It’s rare that a game doesn’t fit neatly into a genre these days. First person shooters. Real time strategy. Beat ’em ups. You know what I mean. But Heavy Rain is, at least in my experience, pretty much a one off. A sort of interactive noir psycho-murder thriller, relatively light on the interaction in some ways, but heavy on plot, tension and drama. Perhaps to some degree it’s the inheritor of that old point-and-click tradition, but the quality of characterisation and atmosphere, along with peculiarities of its gameplay (particularly that you never save, you just have to go wherever your decisions and mistakes take you), make it unlike anything I’ve ever played. Whether it will prove to be an influential milestone or a curious dead-end remains to be seen. Perhaps a bit of both, but I actually really enjoyed the experience.

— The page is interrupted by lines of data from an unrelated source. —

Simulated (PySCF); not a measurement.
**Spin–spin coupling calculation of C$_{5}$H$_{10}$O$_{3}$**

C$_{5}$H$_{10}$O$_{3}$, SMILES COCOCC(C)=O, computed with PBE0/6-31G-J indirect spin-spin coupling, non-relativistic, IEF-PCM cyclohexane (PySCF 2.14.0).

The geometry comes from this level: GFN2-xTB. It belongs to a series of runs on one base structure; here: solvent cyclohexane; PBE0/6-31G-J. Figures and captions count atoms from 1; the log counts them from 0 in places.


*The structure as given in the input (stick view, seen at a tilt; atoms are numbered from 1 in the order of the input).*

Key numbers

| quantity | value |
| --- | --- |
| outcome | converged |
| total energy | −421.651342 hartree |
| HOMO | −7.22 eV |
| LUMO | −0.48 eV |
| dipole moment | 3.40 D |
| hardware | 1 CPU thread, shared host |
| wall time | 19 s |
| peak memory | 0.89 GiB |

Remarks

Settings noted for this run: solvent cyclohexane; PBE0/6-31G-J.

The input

So, the origami killer is drowning little boys in a rain drenched unidentified US city and you, in the four guises of a bereaved father, dishevelled PI, addict FBI profiler, and spunky journalist, must bring him to book before he kills again. Simple. Actual gameplay is achieved by wandering around various meticulously detailed locations and performing tasks using combinations of timed motions and button presses. Which is a little tedious to begin with as you struggle to brush your teeth, wee, and perform other household chores, but soon becomes quite mesmeric, and eventually as you survey crime scenes, battle hoodlums, and struggle with windows in burning buildings, really quite tense. The level of detail on the characters, not necessarily in pure graphics but in the tics of voice and motion, and the way in which you’re involved with quite banal aspects of their lives makes for strangely compelling gameplay. Or perhaps viewing, since it feels more like a film than a game at times. You feel like you know these people and as a result you root for them, fear for them.
Much has been said of the game’s supposed fluidity – that it will take radically different courses depending on your choices, no two games alike and etc. It’s something I’ve heard a lot before about various games, and have to say I’ve nearly always been disappointed in that regard. I can’t really speak to how meaningful that is in Heavy Rain, since I’ve only played it through the once, by all accounts the variations are reasonably limited for most of the plot, then get pretty intense. Central characters can die and there’s a huge range of endings. Whether characters would have survived however good my button mashing was, I don’t know, but certainly the sense the game created that there was real jeopardy was powerful. A truly new experience to realise that you can’t just nip back to your save game and get it right second time round. A couple of times, as I held a gun on one person or another, the option to press the R1 button vibrating beside my itchy trigger finger, I really wasn’t sure what to do, and that has to be a good thing. It’s a reasonably short game – took me about fifteen hours to run through, I think – but the level of drama is hard to match.
Now certainly it’s not perfect. The early sections dragged a little. The button pressing doesn’t always really match what’s going on in any particularly intuitive way, and the six-axis stuff (where you shake the controller itself around in the manner of a wii remote) is pretty ropey on PS3. Sometimes while plodding about the locations looking for the next clue or cupboard to open you’d become intensely aware the options were actually painfully limited. The faces were good on the whole, but not quite up to, say, Uncharted 2 standards. The mouths especially were odd, occasionally at times of high emotion I felt like I was watching one of those comedy sketches where an impressionist’s mouth is keyed amusingly over a photo. Some scenes were a little incongruous – a sudden lurid shoot-out when up to that point things had all been admirably understated grated in particular. And love seemed to blossom out of pretty much nowhere. Hello, let me bind your wound, I love you. But in general the plotting and characterisation was admirably convincing. It felt like a mature game, not just ’cause it had, you know, blood and boobs, but because the dialogue, the themes, the plotting, were grown up. Were realistic. When it all came together, accompanied by a brilliant score, it had some seriously good moments, and overall you’ve got to applaud the adventure, guts, and innovation of the developers. Because there aren’t anywhere near enough unique games out there.